Pete Townshend gives his opinion on David Bowie and his death
The Who guitarist Pete Townshend recalled in an radio interview David Bowie‘s death and said that the musician had a wild life. Townshend also commented about when he first heard about Bowie.
The Who’s Pete Townshend talks about David Bowie’s death:
“It seems like a fresh tragedy, I have to admit. A lot of people that knew him had suspected that the illness that he was suffering was more severe than perhaps we all knew in public. Because he kind of went to the ground. [Producer] Tony Visconti was working with him right to the end, I think. Yeah, time flashes by and I think about him a lot.”

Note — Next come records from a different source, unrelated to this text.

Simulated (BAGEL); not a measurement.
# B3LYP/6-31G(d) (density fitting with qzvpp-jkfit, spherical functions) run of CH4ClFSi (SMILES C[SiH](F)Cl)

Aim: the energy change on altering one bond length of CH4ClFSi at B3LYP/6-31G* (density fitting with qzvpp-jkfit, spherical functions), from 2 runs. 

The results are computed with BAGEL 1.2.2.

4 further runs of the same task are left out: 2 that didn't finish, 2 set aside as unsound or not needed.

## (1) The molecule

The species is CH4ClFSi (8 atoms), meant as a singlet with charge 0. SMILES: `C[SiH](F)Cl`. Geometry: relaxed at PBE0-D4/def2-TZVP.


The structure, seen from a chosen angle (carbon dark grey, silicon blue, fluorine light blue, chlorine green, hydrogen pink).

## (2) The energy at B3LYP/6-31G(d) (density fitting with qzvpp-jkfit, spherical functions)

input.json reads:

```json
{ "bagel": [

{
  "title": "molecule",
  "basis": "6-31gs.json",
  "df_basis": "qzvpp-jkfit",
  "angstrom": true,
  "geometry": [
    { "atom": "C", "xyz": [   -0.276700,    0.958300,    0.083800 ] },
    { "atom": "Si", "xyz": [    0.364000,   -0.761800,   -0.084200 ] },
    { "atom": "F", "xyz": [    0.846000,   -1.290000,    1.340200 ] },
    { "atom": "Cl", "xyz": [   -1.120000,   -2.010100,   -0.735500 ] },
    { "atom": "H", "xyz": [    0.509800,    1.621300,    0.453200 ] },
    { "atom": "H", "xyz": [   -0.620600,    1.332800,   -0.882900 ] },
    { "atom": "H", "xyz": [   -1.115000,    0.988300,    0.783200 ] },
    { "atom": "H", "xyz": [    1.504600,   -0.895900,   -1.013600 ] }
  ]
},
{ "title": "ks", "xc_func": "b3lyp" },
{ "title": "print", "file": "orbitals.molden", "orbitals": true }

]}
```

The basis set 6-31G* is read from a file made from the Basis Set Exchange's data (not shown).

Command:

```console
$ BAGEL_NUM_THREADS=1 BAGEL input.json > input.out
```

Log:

Do you remember first hearing the news that he died?
“Not really, no. I think what actually happens when that somebody’s been seriously ill is that there’s that strange mixture… You know, he was younger than I am by a couple of years anyway.”
“But when you get past your 60s in this business – in the rock business – you thank god and whatever other being you might worship for the fact that you’re still here. And I think it’s with relief in a sense that some people are released if you like in normal ways that David was.”
“When I knew him in the early days, he was what I would call incredibly hard living! He really did live high and he lived hard, and he could have been another Jimi Hendrix, Keith Moon casualty – there’s no question about it.”
“There’s no point gilding the lily here or pulling back on the facts. He was a bit of a wild man; he just was so super cool. So glamorous, and so sweet a man, so kind, and so hard-working too, so interested in the arts. Also so intelligent that it disguised the fact that underneath it all he was a filthy rock star.”
“So no, I wasn’t surprised. What I’m actually leading up to say is that I was relieved that his suffering was over. I think you know he’d been very ill.”
When were you first aware of him?
“Well, this is a weird story. I was published from about 1964 onwards by a guy called David Platts who ran a company that published people like Leslie Bricusse, and Anthony Newley, and people like that. And I was one of his first second-generation songwriters. His company was called Essex.”
“One day I was walking, I lived in Ebury Street in Victoria, and a shout came across the street from a mod looking guy with blonde hair, backcombed. This would have been probably about 1966, early ’67 – and it was David.”
“He was with his then-wife Angie, and he shouted across the road, ‘Really loved your demo of ‘Join My Gang’.’ Which was a song that I’d written for one of Robert Stigwood’s artists. I said to him, ‘How did you hear that?'”
“And he said: ‘Well, I work at Essex and I’ve heard all your demos.’ So what he’d done is – whenever I wrote a song, I would send a demo to Fabulous Music. Which was my company hosted by Essex, and he’d been through my demos and listened to all my songs, the ones I’d recorded at home. I didn’t know anything about him. Anyway, I asked his name and he said then his name was David Jones. That was my first meeting,” Pete Townshend said.